Step 1: Check system time and NTP sync state.
Command
timedatectl status

This is the fastest high-level signal: current time, time zone, and whether the host believes it is synchronized and running NTP.

Local time: Sun 2026-01-25 07:12:19 EST
Universal time: Sun 2026-01-25 12:12:19 UTC
RTC time: Sun 2026-01-25 12:12:18
Time zone: America/New_York (EST, -0500)
System clock synchronized: yes
NTP service: active
RTC in local TZ: no
Step 2: Verify the chrony service is running.
Command
sudo systemctl status chronyd --no-pager

Confirm the unit is active. If chrony is down, the clock can drift quickly and timestamps become unreliable.

● chronyd.service - NTP client/server
Loaded: loaded (/usr/lib/systemd/system/chronyd.service; enabled; preset: enabled)
Active: active (running) since Sun 2026-01-25 06:58:41 EST; 13min ago
Main PID: 1042 (chronyd)
Step 3: Confirm chrony is syncing to a source.
Command
chronyc sources -v

A selected source (^*) is the signal that the host is actively syncing rather than free-running.

Number of sources = 2
MS Name/IP address         Stratum Poll Reach LastRx Last sample
===============================================================================
^* time1.example.net             2   6   377    32   -18us[ -41us] +/-  22ms
^+ time2.example.net             2   6   377    33   +12us[  -8us] +/-  24ms
Verify

If you do not see a ^* source, check reach (Reach column), DNS, and firewall rules, then review journalctl -u chronyd for failures.

Step 4: Back up the chrony configuration before making changes.
Command
sudo cp -a /etc/chrony.conf /etc/chrony.conf.bak

This gives you an immediate rollback path if the change introduces an error or alters sync behavior unexpectedly.

Step 5: Apply a makestep setting and confirm it was written.
Command
echo 'makestep 1.0 3' | sudo tee -a /etc/chrony.conf

makestep allows chrony to step the clock when the offset is large (commonly after boot or outages). Using tee makes the write explicit and visible.

makestep 1.0 3
Step 6: Restart chronyd to apply the change.
Command
sudo systemctl restart chronyd

A restart is a clean way to ensure the updated configuration is loaded.

Step 7: Confirm chronyd returned to an active state.
Command
systemctl is-active chronyd
active

If this is not active, fix the configuration and confirm you can restart cleanly before continuing.

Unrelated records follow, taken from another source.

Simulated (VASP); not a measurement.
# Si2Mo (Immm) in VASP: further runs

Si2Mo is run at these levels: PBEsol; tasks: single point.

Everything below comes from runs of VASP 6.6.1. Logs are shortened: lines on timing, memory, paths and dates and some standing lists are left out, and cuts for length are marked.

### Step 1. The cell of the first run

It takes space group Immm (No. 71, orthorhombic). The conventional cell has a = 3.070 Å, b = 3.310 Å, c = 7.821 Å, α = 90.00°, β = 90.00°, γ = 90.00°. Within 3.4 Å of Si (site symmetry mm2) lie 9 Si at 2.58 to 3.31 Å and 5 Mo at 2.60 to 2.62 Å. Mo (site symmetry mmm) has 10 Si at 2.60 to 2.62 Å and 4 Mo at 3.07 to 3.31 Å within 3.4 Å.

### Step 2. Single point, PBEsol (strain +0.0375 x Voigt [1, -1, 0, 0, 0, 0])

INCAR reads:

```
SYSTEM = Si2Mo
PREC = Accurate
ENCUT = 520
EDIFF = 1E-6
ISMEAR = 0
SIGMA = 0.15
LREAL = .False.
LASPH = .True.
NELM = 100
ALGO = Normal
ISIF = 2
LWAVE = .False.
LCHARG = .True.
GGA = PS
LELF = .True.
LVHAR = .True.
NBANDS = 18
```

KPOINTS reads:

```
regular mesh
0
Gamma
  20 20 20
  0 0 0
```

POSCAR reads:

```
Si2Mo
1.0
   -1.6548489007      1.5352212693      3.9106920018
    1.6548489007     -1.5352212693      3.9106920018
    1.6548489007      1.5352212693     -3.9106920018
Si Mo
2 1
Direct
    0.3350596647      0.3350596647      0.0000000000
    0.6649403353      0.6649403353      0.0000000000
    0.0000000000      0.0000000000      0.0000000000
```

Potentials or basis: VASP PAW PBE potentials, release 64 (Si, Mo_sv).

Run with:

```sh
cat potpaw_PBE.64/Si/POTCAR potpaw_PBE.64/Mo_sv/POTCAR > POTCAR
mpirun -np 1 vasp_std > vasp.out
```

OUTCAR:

Step 8: Check journald disk usage.
Command
journalctl --disk-usage

This is a quick health check for journal storage pressure and retention behavior.

Archived and active journals take up 72.0M in the file system.
Step 9: Review recent chronyd logs from the journal.
Command
journalctl -u chronyd -n 8 --no-pager

This confirms the restart is recorded and that chrony selected a source after the configuration change.

Jan 25 06:58:41 lab137 systemd[1]: Starting NTP client/server...
Jan 25 06:58:41 lab137 chronyd[1042]: chronyd version 4.4 starting (+CMDMON +NTP +REFCLOCK +RTC +PRIVDROP +SCFILTER +SIGND +ASYNCDNS +NTS)
Jan 25 06:58:43 lab137 chronyd[1042]: Selected source time1.example.net
Jan 25 07:11:58 lab137 systemd[1]: Stopping NTP client/server...
Jan 25 07:11:59 lab137 chronyd[1189]: Selected source time1.example.net
Step 10: Confirm rsyslog is running.
Command
sudo systemctl status rsyslog --no-pager

If rsyslog is down, responders may think logs are missing on disk even though the journal still contains unit output.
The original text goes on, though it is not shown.